Cardenas, coached by Joel Diaz, entered the contest ranked #4 by the WBA. He was expected to handle Ramirez with little difficulty, but this was a close, tactical fight through eight frames when lightning struck in the form of a left hook to the liver from Cardenas. Ramirez went down on one knee and wasn’t able to beat the count. It was as if Cardenas summoned the ghost of Micky Ward who had a penchant for terminating fights with the same punch that arrived out of the blue.

The official time was 1:37 of round nine. Cardenas improved to 25-1 with his14th win inside the distance. Ramirez, who was stopped in the opening round by Nick “Wrecking” Ball in London in his lone previous fight outside Mexico, falls to 23-3-3.

Co-Feature

In an upset, Tijuana super welterweight Damian Sosa won a split decision over previously undefeated Marques Valle, a local area fighter who was stepping up in class in his first 10-round go. Sosa was the aggressor, repeatedly backing his taller opponent into the ropes where Valle was unable to get good leverage behind his punches.

The 25-year-old Valle, managed by the influential David McWater, was the house fighter. This was his 10th appearance in this building. He brought a 10-0 (7) record and was hoping to emulate the success of his younger brother Dominic Valle who scored a second-round stoppage of his opponent in this ring two weeks ago, improving to 9-0. But Sosa, who brought a 24-2 record, proved to be a bridge too high.

The judges had it 97-93 and 96-94 for the Tijuana invader and a disgraceful 98-92 for the house fighter.

Also

In a fight whose abrupt ending would be echoed by the main event, 34-year-old SoCal featherweight Ronny Rios, now training in Las Vegas, returned to the ring after a 22-month hiatus and scored a fifth-round stoppage over Nicolas Polanco of the Dominican Republic.

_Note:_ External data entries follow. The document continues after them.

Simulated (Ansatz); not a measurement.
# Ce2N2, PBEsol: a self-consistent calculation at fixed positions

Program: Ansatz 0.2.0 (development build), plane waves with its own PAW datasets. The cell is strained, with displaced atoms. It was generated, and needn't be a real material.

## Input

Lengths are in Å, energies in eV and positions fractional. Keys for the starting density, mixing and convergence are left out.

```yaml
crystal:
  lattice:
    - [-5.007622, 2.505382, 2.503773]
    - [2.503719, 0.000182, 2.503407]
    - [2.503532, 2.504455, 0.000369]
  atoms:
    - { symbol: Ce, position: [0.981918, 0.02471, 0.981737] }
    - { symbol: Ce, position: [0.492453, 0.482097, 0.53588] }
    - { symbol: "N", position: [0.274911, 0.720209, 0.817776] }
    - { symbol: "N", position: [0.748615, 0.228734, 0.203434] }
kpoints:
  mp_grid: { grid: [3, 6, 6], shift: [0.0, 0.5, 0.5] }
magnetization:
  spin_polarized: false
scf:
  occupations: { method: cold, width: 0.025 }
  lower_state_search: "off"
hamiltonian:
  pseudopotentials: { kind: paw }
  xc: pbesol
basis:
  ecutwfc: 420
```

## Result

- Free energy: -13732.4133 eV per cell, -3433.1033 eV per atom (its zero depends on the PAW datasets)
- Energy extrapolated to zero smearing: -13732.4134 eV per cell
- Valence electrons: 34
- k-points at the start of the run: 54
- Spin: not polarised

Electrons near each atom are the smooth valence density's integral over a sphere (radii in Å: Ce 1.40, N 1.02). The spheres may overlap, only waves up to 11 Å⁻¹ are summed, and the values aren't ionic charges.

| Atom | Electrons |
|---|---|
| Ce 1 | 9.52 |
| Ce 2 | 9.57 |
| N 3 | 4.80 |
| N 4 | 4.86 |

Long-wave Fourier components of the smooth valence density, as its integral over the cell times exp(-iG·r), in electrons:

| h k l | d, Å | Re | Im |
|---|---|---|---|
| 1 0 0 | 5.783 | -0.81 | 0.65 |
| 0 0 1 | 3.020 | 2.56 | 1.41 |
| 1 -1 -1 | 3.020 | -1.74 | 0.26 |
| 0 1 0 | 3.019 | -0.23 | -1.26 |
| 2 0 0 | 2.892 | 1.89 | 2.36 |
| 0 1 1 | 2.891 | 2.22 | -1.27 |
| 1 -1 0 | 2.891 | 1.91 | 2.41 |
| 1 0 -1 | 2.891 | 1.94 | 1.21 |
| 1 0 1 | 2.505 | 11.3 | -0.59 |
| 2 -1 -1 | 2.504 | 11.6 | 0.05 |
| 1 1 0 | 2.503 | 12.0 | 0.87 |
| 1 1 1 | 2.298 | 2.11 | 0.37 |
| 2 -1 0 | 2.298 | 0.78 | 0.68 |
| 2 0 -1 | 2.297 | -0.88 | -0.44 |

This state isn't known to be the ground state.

A three-punch combo climaxed by a left hook to the liver took the breath out of Polanco who slumped to his knees and was counted out. A two-time world title challenger, Rios advanced to 34-4 (17 KOs). Polanco, 34, declined to 21-6-1. The official time was 0:54 of round five.

The next ProBox show (Wednesday, May 8) will have an international cast with fighters from Kazakhstan, Japan, Mongolia, and the United Kingdom. In the main event, Liverpool’s Robbie Davies Jr will make his U.S. debut against the California-based Kazakh Sergey Lipinets.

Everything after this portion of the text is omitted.